40
My birthday was January 11th 2026. I am now 40 years old. Alone in Ras Al Khaimah. Which if you don’t know is what happens when you can’t afford Dubai anymore.
I moved in yesterday. Studio apartment. AED 32,000 a year which sounds like a lot until you do the math and realize it’s like $8,700 USD for twelve months of rent, which is what people in Manhattan pay for six weeks in a shoebox next to a rat. So actually I’m winning. Or am i? The apartment is beachfront. Hayat Island. “Prime location” according to the listing. I’m staring at the Arabian Gulf right now and it’s beautiful and I feel nothing.
40 years old with nothing to look forward to, no car, no house. No children. No equity. No passive income streams. No accomplishments that I could point to at a dinner party not that I get invited to dinner parties. What I have is a mass of savings that’s getting lighter by the month, a laptop, a Binance account, and the same LinkedIn profile I’ve been polishing for fifteen fucking years. “Open to opportunities.” Yeah. Me and every other guy who got spat out by the machine.
I lost my job at DIFC a few months ago. The Dubai International Financial Centre. Which sounds prestigious when you say it fast. Glass buildings. Men in good suits. The illusion that you’re participating in something that matters. Then one day you’re not, and you’re googling “cheapest emirates to live in” at 2am, and the algorithm serves you Ras Al Khaimah like it’s doing you a favor.
So here I am. Back to hustling. Again.
Let me tell you about Dubai since we’re here.
Dubai is a city built on the principle that if something looks expensive it basically is expensive and therefore you are successful for being near it. The tallest building. The biggest mall. The indoor ski slope in the desert. It’s Disneyland for people who think wealth is a personality trait. I lived there for years. I worked with crypto influencers: seven of them, if you’re counting and I can tell you for free and with full confidence that every single one of them is a worse person in real life than they are online. Which is saying something because online they’re already insufferable.

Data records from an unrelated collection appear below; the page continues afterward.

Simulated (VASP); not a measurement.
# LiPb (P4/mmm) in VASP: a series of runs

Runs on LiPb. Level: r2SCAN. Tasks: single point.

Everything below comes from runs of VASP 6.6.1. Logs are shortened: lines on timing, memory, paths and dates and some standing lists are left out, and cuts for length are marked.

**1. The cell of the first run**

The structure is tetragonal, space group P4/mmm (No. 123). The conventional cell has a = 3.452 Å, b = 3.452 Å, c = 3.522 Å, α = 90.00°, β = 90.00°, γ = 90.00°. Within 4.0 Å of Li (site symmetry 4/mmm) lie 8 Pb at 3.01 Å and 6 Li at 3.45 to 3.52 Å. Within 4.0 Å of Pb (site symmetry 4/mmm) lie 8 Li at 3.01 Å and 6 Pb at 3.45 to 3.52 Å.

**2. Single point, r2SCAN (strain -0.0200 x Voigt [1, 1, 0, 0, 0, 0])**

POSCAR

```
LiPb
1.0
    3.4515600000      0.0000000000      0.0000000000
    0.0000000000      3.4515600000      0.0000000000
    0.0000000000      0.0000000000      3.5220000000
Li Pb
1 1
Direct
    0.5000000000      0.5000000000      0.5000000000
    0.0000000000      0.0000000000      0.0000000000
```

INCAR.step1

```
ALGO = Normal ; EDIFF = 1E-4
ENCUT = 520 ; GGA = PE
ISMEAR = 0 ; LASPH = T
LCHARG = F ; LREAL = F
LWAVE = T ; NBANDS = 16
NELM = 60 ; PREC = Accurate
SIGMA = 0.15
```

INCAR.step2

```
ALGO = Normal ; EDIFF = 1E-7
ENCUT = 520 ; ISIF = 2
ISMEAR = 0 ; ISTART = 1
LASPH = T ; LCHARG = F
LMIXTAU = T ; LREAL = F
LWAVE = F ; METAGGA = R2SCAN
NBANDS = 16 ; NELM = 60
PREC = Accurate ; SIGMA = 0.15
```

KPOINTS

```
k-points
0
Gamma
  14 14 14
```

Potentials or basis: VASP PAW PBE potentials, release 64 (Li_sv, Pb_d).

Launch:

They scam. Their online personalities, friends, on business partners, and most think the world revolves around them (feedback from followers/subscribers). They talk about “building communities” while extracting every dollar from the communities they build. They post gym selfies and gratitude journals and “gm” tweets and behind the scenes they’re all scrambling, desperate, hollow. Dubai is perfect for them. The whole city is a green screen. Nothing is real. Everyone is performing. The Lamborghinis are rented. The Rolex watches are financed. The smiles are exhausted.
And I’m not saying I’m better than them. That’s the thing. I’m not. I played the same game. I wrote the research reports. I helped build the narratives. I told myself I was “providing value” because the analysis was good, the thesis was sound but at the end of the day I was just another guy making content for the casino. Giving people reasons to put money into things that would probably go to zero. Was I lying? Not technically. Was I helping? I honestly don’t know anymore.
Crypto is a rigged game but so is everything else. At least crypto is honest about being fake. Traditional finance pretends there are rules.
I’m 40.
At 20 I thought I’d have it figured out by 30. At 30 I thought okay, 35 for sure. At 35 I thought maybe 40 is when it all clicks, when the compound interest of effort finally pays off, when I wake up one day and feel like I’ve arrived somewhere.
I’m 40 and I’m applying for jobs. Again. Updating the resume. Again. Tweaking the cover letters. “I’m excited about this opportunity”, no I’m not, I’m desperate, but you can’t say that. “I believe my experience in digital assets research” yeah, my experience watching grown men lose their life savings on coins named after dogs, my experience being the smartest guy in rooms full of scammers, my experience knowing exactly what’s happening and being powerless to do anything except participate.
I have plans. I always have plans. Start a Discord community. Share the research there. Maybe YouTube. Build an audience. Monetize. Become one of those guys with a following who can say “I don’t need a job, I have a platform.” The dream of every laid-off millennial. Become your own media company because the actual companies don’t want you anymore.
But I’ve had these plans before. Multiple times. And I’m 40 now, and the plans are still plans, and I’m still here, staring at a beach I can’t enjoy because enjoyment requires money and money requires either a job or a hustle and the job market is cooked and the hustle is exhausting and what the fuck am I even doing?
The question I keep coming back to, alone in this studio on my 40th birthday: Is the game rigged or am I just bad at it?
Because if it’s rigged then I can stop blaming myself. I can say “the system failed me” and feel righteous about it and join the ranks of folks who know the truth about how the world really works. But if it’s me, if I’m the problem then I have to sit with that. I have to accept that other people made it and I didn’t, that the opportunities were there and I fumbled them, that 40 years of choices led me to a studio apartment in the cheapest emirate, starting over again, alone.
I don’t know which is worse.
Probably both are true. The game is rigged AND I’m bad at it. The system is broken AND I made mistakes. The world is unfair AND I am responsible. These things can coexist. They do coexist. In me. Right now. On my birthday.
I thought about ending this essay with something hopeful. “But I’m not giving up. I’m going to keep going. The best is yet to come.” That’s what you’re supposed to say. That’s the redemption arc the algorithm rewards. Vulnerability followed by determination. Darkness followed by light.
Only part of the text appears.